A Few Good Moms: Can you handle the truth about holiday hesitation?

Sometimes it takes a little nudge, or some reassurance from mom, to embrace the holiday season.
Sometimes it takes a little nudge, or some reassurance from mom, to embrace the holiday season. Getty Images/iStockphoto

The mom frowns as she straightens the stockings over the hearth, mentally running down an endless To Do list. She notices her son sitting in the corner staring at the fireplace. “Mom, will you help me write a letter to Santa?” he asks. “Of course,” she says, “Do you want to tell him your list?”

“I want to tell him not to come,” he answers.

You want the truth about holiday hesitation? I think you can handle it.

The year my youngest son asked if we could write a letter to Santa telling him not to come, my maternal life flashed before my eyes. Boy, it looked like I had really done it this time.

Had my holiday hesitation spilled over into my family’s experience? It made me cringe to think so. I began to consider my recent seasonal transgressions:

First, there was my tendency to moan and groan about the gangbuster arrival of the Christmas season. In my defense, Christmas displays and music appear immediately following Halloween; who can blame my unenthusiastic reaction? Come on, people! Let’s focus on Thanksgiving first – especially since my brother and sister-in-law host that gathering. All I have to do is run the Turkey Trot with my crew, show up for the big meal, and try not to let the guilt suffocate me. Oh, and also plan to take my turn at Christmas . . .

Was my son in the room when I picked up my laptop and threatened to throw it out the window? I am pretty sure the dog was the only one who witnessed those antics. Of course, he might have heard me hollering at my Inbox, as it refilled precipitously with holiday deals and incredible offers and free shipping if ordered in the next five minutes and exclusive opportunities just for me that I wouldn’t have been surprised if the whole system just crashed under the weight of my potential consumerism.

Speaking of which, perhaps he witnessed my panic attack after shoving yet another mysterious brown box into the back room where I’d set up the wrapping supplies on a card table. How many boxes were in there, anyway? Didn’t we absolutely agree to dial it down this year? Funny, I know other times I have felt a real joy in gift giving. Why does that feeling often escape me at Christmas?

Did I freak out during Christmas tree family time? It is entirely possible. I do remember hollering at the boys to stop chasing each other around the Christmas tree lot; I hit drill sergeant mode more than once regarding what decoration went where; I am certain I mentioned, ah, just a few times that I had hauled ALL of the boxes down from the attic with all of the decorations, could they settle down for just a minute and get serious about getting them from the box to the tree? Because everyone knows that Christmas is serious business! What, you thought this was supposed to be fun?

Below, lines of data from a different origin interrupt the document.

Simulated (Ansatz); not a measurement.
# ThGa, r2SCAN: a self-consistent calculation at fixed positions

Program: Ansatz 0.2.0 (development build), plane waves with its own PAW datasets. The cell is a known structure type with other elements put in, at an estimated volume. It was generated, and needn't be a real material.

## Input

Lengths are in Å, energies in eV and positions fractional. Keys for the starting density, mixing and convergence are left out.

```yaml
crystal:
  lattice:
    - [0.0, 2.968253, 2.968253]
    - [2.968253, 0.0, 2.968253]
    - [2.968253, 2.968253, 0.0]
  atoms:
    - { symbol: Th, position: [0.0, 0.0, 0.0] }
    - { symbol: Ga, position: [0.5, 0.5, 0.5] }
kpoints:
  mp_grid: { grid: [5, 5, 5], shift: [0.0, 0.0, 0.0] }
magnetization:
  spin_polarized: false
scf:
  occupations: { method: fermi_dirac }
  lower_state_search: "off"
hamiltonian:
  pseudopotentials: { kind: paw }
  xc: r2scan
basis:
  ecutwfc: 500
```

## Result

Maybe he saw me begin to cry at the women’s Christmas communion service. No, impossible – he wasn’t there then, when the peaceful sanctuary and the beautiful music all became too much for me. When my heart was truly full – thankful for the blessings in my life, hurting for those I loved who were suffering that season, nostalgic for all the people and places of Christmas past. Humbled by the gifts of faith and grace – and how easy it was to be distracted from the point of it all.

I decided I had better just face the music as to why my son wanted to un-invite Santa this year.

“Oh, I want him to come,” he clarified emphatically when I asked for more details. “I just want him to come through the front door. I do NOT like that chimney idea at all. That is scary. Do you think he’d mind?”

I confirmed that he would not mind at all. How funny that my son would have such a crazy Christmas worry – I suppose the apple does not fall far from the tree. We all may have moments that give us pause during the hectic holiday season, but the truth is, when it comes to appreciating the true spirit of Christmas, there is no time like the present.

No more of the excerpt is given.